Skip to content

HowardLiYH/RISP

Repository files navigation

🐻‍❄️ RISP: When the Regime Returns

Regime-Invariant Specialist Pools — Retention and Invariance in Decision-Focused Strategy Pools for Non-Stationary Markets

The reward-chaser trashes the crisis playbook during calm markets; the RISP specialist sleeps on it — and when the regime returns, one panics and one performs.



Python 3.9+ License: MIT Numbers: traced to JSON Honesty: 3 nulls shipped

The crisis specialist should idle through calm markets — and still be right about the next crisis, not the last one.

PapersCore IdeaKey ResultsHonest NullsQuick StartExperimentsCitation


📖 Abstract

RISP (Regime-Invariant Specialist Pools) is a strategy-pool architecture for decision-focused (predict-then-optimize) learning under regime-switching non-stationarity. Its claim: financial non-stationarity is two-layered, and the layers are owned by different design knobs.

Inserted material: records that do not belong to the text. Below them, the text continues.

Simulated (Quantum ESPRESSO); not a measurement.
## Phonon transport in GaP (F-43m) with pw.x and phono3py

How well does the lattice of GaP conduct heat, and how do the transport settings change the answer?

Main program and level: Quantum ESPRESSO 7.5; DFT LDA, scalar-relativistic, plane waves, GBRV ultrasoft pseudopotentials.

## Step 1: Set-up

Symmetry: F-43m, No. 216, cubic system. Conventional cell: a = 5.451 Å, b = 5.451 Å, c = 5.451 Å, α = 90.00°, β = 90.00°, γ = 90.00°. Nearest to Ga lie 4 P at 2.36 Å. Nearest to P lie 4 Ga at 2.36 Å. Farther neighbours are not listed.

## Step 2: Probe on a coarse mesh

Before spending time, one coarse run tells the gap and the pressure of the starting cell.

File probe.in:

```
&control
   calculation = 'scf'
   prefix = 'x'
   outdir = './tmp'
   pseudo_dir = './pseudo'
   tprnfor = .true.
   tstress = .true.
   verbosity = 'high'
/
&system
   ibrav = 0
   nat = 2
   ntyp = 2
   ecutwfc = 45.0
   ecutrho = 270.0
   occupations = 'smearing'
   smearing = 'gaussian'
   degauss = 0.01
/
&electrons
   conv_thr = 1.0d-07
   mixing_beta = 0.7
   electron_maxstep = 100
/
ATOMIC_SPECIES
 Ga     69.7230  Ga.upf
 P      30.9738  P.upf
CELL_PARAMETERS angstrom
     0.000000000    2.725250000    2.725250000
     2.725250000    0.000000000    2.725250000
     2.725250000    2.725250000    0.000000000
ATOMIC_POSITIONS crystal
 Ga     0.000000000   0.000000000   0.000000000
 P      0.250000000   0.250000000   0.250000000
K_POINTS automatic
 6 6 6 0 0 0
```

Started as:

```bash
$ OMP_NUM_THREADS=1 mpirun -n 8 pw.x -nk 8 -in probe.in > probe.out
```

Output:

  • (N1) Regimes switch and recur with long, irregular dormancy. Any allocator that assigns capacity by chasing current reward — trailing-Sharpe capital weights, a learned MoE gate — starves and overwrites the dormant-regime specialist, because a dormant regime emits no reward to protect itself with. The fix is an allocation property: a reward-independent, covering regime→specialist assignment, which RISP reaches emergently via batched winner-take-all competition (the GAUSE mechanism, ported to decision regret) and then pins.
  • (N2) Each recurrence differs (2008 ≠ 2020 ≠ 2022). A retained specialist trained by ERM still fails out-of-distribution on the next episode of its own regime — retention preserves the overfitting too. The fix is an objective property: train each niche on Var_e[ℓ_e] + β·E_e[ℓ_e] across the regime's historical episodes (an Inv-PnCO-style invariance penalty on an SPO+ decision-regret surrogate).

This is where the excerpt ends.